In this fictional country there is a billionaire who lives on the fringes of society who, come nightfall, dresses as a bat. Somewhere, in a state far across that country is a pastel-coloured suburb that has a collapsing Gothic ruin towering over it. Inside, among the debris of its decaying attic, lives a young man whose fingers are scissor blades. Elsewhere the ghosts of a married couple haunt their idyllic home and a film director is unknowingly making the worst film ever. All of these lives are marked by some sense of tragedy and are lived out by individuals who, through choice as much as circumstance, live on the very edges of normal society. These people, who are aware of their difference and so conduct their lives by their own codes and morals, seek not to become part of normality but simply to interact with it. And, in most cases, they are really only one person – Tim Burton.
‘Tim Burton, like his work, is a wonderful mess. He’s falling-apart funny and completely alienated; he’s morbid and ironic; he’s the serious artist as goofball flake. A self-described “happy-go-lucky manic depressive.”‘ – David Breskin (Inner Views: Filmmakers in Conversation)

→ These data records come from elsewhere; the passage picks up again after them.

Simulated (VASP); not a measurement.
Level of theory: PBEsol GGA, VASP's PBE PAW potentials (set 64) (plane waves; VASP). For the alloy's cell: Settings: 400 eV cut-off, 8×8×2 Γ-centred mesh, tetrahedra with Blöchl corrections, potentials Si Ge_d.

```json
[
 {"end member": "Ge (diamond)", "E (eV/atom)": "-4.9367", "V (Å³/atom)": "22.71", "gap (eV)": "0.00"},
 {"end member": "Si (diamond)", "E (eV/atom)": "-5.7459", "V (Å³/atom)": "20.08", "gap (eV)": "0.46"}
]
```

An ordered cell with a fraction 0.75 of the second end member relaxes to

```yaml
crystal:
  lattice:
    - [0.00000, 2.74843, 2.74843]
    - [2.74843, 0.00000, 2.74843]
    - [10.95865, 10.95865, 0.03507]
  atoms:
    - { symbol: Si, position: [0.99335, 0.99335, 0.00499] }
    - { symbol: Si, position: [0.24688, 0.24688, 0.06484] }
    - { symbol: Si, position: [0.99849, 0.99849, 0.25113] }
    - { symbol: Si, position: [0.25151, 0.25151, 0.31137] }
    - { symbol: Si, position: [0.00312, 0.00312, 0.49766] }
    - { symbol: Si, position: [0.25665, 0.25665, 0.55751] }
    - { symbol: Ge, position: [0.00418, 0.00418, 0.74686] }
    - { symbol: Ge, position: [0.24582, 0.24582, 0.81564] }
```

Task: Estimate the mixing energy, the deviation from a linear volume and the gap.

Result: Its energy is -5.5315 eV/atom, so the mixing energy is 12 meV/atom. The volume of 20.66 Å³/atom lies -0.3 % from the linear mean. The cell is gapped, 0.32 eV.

In perhaps true auteur fashion, it could be argued that if you have seen one Tim Burton film then you have effectively seen them all, so distinct and persistent is his vision. His growing body of work is populated with stripes, concentric swirls and pools of darkness that are all shot through with a manic humour; grotesque images are compounded by their Gothic trappings; there is an occasional preoccupation with falling snow and faithful dogs; there’s the distinct lack of parental figures; the repeated occurrence of resurrection collides with a total disrespect for authority; generic subversion is a mantra; the protagonist must be an outsider and the narrative fixated with how they came to be that way. The source for this ‘wonderful mess’ lies not just in a perceptive artistic vision but in one that seemingly attempts to make physical the past in order to relive it, experience it and understand it. It is a concerted attempt to embrace something that was once painful in order to accept it. This may seem like a grand elevation of the ‘visionary’ Tim Burton – an emotive reading of the pained artist to quantify the repetition – but a cursory examination of Burton’s childhood and subsequent development into adulthood demonstrates foundation experiences that have been absorbed and reworked, reiterated and relived into one of the most popular bodies of contemporary cinematic work. It may well be art but it is also entertainment, a tragedy and a comedy, a reflection of the self as much as wider society.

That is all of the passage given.